Tuesday, February 26, 2002

Sun's hardware and software is good A while ago I claimed that Sun was the Apple of the Unix world because they tied hardware to software. My most excellent friend BE writes in with these comments:
on tying OS to hardware: i don't really consider apple or microsoft as contenders in the serious computing category, and for this reason i think your likening of them to sun is not really on point. here's the difference: apple and microsoft are in the business of providing pleasant UIs for mundane tasks (email, internet, word processing). or at least, they should be. redmond's every effort to build a serious big-iron platform has fallen flat. the only guys buying NT servers are people with lots of money and no expertise, or medium/small enterprises. this is fine, as microsoft can fill a niche in this particular market. however, they have no hold on the buyers in the serious unix market that Sun, IBM, and possibly HP hold, along with others like SCO and EMC. so, sun is *not* the apple of the unix world because its hardware addiction is voluntary and extremely beneficial. (apple's is no longer by choice, and it will eventually kill them).

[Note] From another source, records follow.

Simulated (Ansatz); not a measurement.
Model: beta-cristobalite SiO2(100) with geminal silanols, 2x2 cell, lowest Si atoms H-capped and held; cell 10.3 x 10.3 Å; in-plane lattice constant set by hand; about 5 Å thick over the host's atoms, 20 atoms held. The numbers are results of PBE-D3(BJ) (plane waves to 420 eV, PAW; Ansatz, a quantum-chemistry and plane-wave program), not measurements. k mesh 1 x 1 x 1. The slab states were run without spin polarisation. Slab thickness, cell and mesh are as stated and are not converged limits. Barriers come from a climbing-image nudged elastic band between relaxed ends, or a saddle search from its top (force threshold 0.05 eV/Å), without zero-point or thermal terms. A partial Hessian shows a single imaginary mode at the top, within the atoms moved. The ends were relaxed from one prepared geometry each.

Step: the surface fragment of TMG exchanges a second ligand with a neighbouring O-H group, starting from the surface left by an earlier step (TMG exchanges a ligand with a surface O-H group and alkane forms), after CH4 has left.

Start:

running, configuring, and maintaining solaris 8 on x86 vs SPARC is a world of difference, and, as someone who does just this on both platforms for a living and has taken a bit of time to understand the differences (Solaris Internals: Core Kernel Architecture -- a must-read if you're going to comment heavily on hardware "addiction" vs platform independence vis a vis sun), i'll readily attest to the fact that the SPARC architecture has been tightly integrated to some of the most important and advanced features in the solaris system. in other words, when you control the chip architecture and the OS, you can hook them together at key points in ways that let you do hard things more easily. moreover, the fact that both are under one roof has allowed sun to radically alter both to fit the changing needs of modern computing (this will also come out in a close reading of the book above, and i'd be happy to comment in more detail if you're interested).

IBM has done much of the same thing with CCS and other platforms with varying degrees of success; EMC holds a lock on the big-iron disk solution because it uses its own hardware, with its own version of SCSI protocol to make stuff happen faster. did this make it hard for sun to port their OS? well, the source is open, so you can decide for yourself. but, in my reading, the answer is a pretty firm "no." that's why they were able to put solaris on x86 in the first place. that they have decided to put a hiatus on multiplatform support does not surprise me either -- in a downturn, you want to circle the wagons around your best performers instead of diverting precious capital towards laggards.

from an administrative and development standpoint, there is no comparison between something like Solaris on SPARC, BSD on anything, or other linuxes mixed and matched with various filesystems, memory managment strategies, and hardware drivers. microsoft can't ever touch this hold on "serious computing" for the same reason that they're in trouble with the law: they don't play nice with the other kids. what i mean is that microsoft doesn't benefit from things like all of the myriad standard unix utilities, the standards-based filesystem architecture (which allows folks like veritas and open source developers to build truly great products), and, soon, they will not benefit from the rich contributions in the field of networking (once .NET becomes an addled, stumbling reality, in my preditions, at least).

they get none of the 40 years experience and cumulative development that the unix world has because they refuse to play nice -- SAMBA is a great example of this (MS would do very well to help the project, as someone like sun or hp surely would; instead, they work hard on crippling it). as a result, microsoft gets to win the desktop war (for now), since the unix community never concerned itself with this and no one else played the game as well as they did in the early years. however, for all that being big helps them in their fight, it isn't the only factor or even the most important one as they saddle up for the race against the ibms and suns of the world.


The key argument here is that Sun owning both the upstream (hardware) and downstream (OS) business allows them to capture all the value from investments that benefit both parties, so there won't be the underinvestment you'd see if these were split. Apple, meanwhile, failed to invest in innovations that created value from both software *and* hardware, turning that asset into a liability. Apple has changed its position on this, getting out of the kernal business (Darwin) and developing the iPod, which delivers a better experience because it runs on combined hardware and software. I don't use the Sun platform and don't know how they use hardware/OS integration to their benefit, but presumably Solaris Internals could set me straight there.